Table 1: AVASD performance of different models under three attack algorithms.

4.3 Audio-Visual Interaction Loss

Table 1 shows the defense performance of different methods under three attack algorithms. (A) denotes the original TalkNet model. (B1)-(B3) are the baselines, which represent models trained using adversarial training [54], and the adversarial examples are generated by BIM, MIM, and PGD, respectively. Adversarial training is conducted by injecting the adversarial data into the training set and thus alleviating the adversarial invulnerability. (C1)-(C4) denote the model trained by incorporating only one of the four losses in Section 3.3. We exhaust the pairwise permutation of the four losses to train AVASD models, which are shown in (D1)-(D6). We select the model with the best defense performance from (D1)-(D6), namely (D3), and combine it with adversarial training to see whether the AVIL can complement adversarial training, and the models are shown in (E1)-(E3). The clean mAP(%) column is the mAP performance testing on the entire evaluation set without adversarial attacks. In order to conduct fair comparison, we get the data with correct prediction for model (A)-(E3), and do intersection of such data to get the testing data.

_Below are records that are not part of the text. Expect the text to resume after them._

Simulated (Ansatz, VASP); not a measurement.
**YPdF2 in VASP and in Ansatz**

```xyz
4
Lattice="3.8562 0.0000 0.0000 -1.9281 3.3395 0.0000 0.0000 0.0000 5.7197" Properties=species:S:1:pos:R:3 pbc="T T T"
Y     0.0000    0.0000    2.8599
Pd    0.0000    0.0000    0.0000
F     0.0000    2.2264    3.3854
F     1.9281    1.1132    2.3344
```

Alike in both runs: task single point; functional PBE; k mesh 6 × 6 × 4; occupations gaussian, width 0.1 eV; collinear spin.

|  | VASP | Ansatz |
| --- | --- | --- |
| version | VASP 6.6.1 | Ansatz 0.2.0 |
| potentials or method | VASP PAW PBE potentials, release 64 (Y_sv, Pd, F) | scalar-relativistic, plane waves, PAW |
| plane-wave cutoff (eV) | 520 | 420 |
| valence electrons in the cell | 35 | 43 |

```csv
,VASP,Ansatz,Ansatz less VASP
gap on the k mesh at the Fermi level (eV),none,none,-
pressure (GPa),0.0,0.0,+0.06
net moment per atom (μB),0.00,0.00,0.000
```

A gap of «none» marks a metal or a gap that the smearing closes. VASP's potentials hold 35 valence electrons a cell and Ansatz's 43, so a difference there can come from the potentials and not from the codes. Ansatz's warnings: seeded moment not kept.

To show the effectiveness of defense methods against adversarial noise, we also set up another evaluation metric, the embedding change ratio (ECR) for audio embedding $z_{a}$ and visual embedding $z_{v}$ after the cross-attention as shown in Fig. 1. (a). Take the audio ECR for example, it is calculated by: $1/K\times\sum^{K}_{i=1}||z_{a,i}-\tilde{z}_{a,i}||_{2}/||z_{a,i}||_{2},$ where $\tilde{z}_{a,i}$ and $z_{a,i}$ are the adversarial and genuine embeddings, $K$ is the number of total frames. ECR measures the embedding change ratio before and after adversarial attacks. A (ECR) and V (ECR) denote the ECR of the audio and visual parts, respectively. The lower the ECR is, the less effect introduced by the attack algorithms and the better the defense performance will be.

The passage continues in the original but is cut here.